Hi Peter,
On Tue, May 13, 2008 at 02:59:46AM +0200, Peter Stuge wrote:
On Mon, May 12, 2008 at 03:36:29PM -0400, Kevin O'Connor wrote:
Have legacybios populate the information:
By a) compiling legacybios on a board by board basis with info for each board merged into the compile process
or b) have the info passed to legacybios from corebios in some raw format, and then have legacybios build the PC specific tables from it
or, have coreboot build the PC specific tables:
and c) put them somewhere in memory where legacybios can then copy it to the 0xf0000 segment
or d) work out some arrangement where coreboot puts them into 0xf0000 in such a way that legacybios doesn't overwrite those areas when it is also loaded into that segment.
I strongly prefer b) above over anything else. I specifically do not want coreboot to know about BIOS tables. coreboot already exports some information. If legacybios needs more information, let's add that to the coreboot tables.
What you're proposing here is that the payload build all the standard bios tables - mptable, pir, e820 map, smbios, acpi. I'm okay with this - it makes sense to me. However, I didn't get the feeling there was a general consensus that this logic should move from coreboot to the payloads.
In any case, there is a catch with doing this - some info is unlikely to be found in the dts (eg, the acpi aml code). This would require we build it into the payload (or somehow get it into a segment for lar to extract).
An alternative would be to have the payload callback into the lar functions to extract and uncompress a segment with the info. Is this okay for a payload to do?
As you also mention, there are some useful configuration items (eg, boot order and floppy drive type). We can either:
a) have coreboot select and configure this and pass the info to legacybios in some way
or b) have legacybios set it in the cmos and present a menu during boot where the user can change the options (eg, "Press [DEL] to enter bios setup".

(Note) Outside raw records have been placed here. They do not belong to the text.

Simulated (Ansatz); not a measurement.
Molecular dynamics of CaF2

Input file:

I'm looking for feedback from the coreboot developers on what the best answers to the above questions are.
Likewise I prefer a) here.
Okay. These are configurable items though, so it naturally means that users need to be able to change them. This will require a payload (or OS app) be capable of writing parts of the flash chip to change the configuration items.
On a related note I would like to request that we try hard not to touch NVRAM at all unless it is absolutely neccessary.
Bochs bios and "legacybios" don't really use the nvram that much. I'll follow up in a separate email.